Discussing the merits of Chinese or any other language is really another discussion, but Chinese people do just fine.

> Again, that's funny comming from somebody who is all emotional about this.

No, this is coming from somebody responding to a shortsighted conjecture.

> Also, thinking I'm talking about engineering and not politics and sociology "is a very stereotypical hacker news viewpoint".

No, I don't think that you're talking about engineering. I'm specifically pointing out that you are treating a human and cultural issue from an engineering perspective, as if it's merely something that can be "fixed". It's a myopic viewpoint, because that's simply not how humans work.

Also in the industry and I have a few counterpoints.

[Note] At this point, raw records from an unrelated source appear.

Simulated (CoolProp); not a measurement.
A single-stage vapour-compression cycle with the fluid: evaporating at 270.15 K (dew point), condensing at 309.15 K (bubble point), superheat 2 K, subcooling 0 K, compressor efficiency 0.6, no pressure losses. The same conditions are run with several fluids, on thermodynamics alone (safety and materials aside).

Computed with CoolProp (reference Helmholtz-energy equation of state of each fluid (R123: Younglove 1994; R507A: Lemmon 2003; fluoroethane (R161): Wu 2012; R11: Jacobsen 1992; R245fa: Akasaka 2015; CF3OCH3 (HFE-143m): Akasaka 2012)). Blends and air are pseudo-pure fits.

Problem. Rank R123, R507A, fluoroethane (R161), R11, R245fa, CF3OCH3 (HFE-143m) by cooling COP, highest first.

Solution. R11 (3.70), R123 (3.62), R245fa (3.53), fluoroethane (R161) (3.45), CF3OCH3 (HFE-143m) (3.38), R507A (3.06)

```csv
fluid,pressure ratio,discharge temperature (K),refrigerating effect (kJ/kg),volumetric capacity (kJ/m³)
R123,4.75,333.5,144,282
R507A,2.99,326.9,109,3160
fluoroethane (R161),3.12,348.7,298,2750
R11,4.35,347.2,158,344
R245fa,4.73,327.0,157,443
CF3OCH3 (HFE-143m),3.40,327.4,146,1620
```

1) That the general level of Canadian English is reducing due to immigrants is ludicrous. You have a significant burden of proof for statements like that.

2) Transcreation is usually understood to mean the translation of creative/marketing texts where cultural and local norms are taken into account (think slogans, taglines etc.). It does not typically mean that you re-write the source text, adding new ideas and concepts. All you are doing in that case is fixing a bad source text. Sometimes we get blamed for translating a bad source accurately, so it's a fine line. But it isn't transcreation.

3) "Creative, complex text" does not make up the majority of a commercial translation operation's workload. Literary translation is a fraction of a fraction of the global translation demand. AI/neural net machine translation works for many, many commercial texts. I'd go so far as to say it works for the majority in the major language pairs.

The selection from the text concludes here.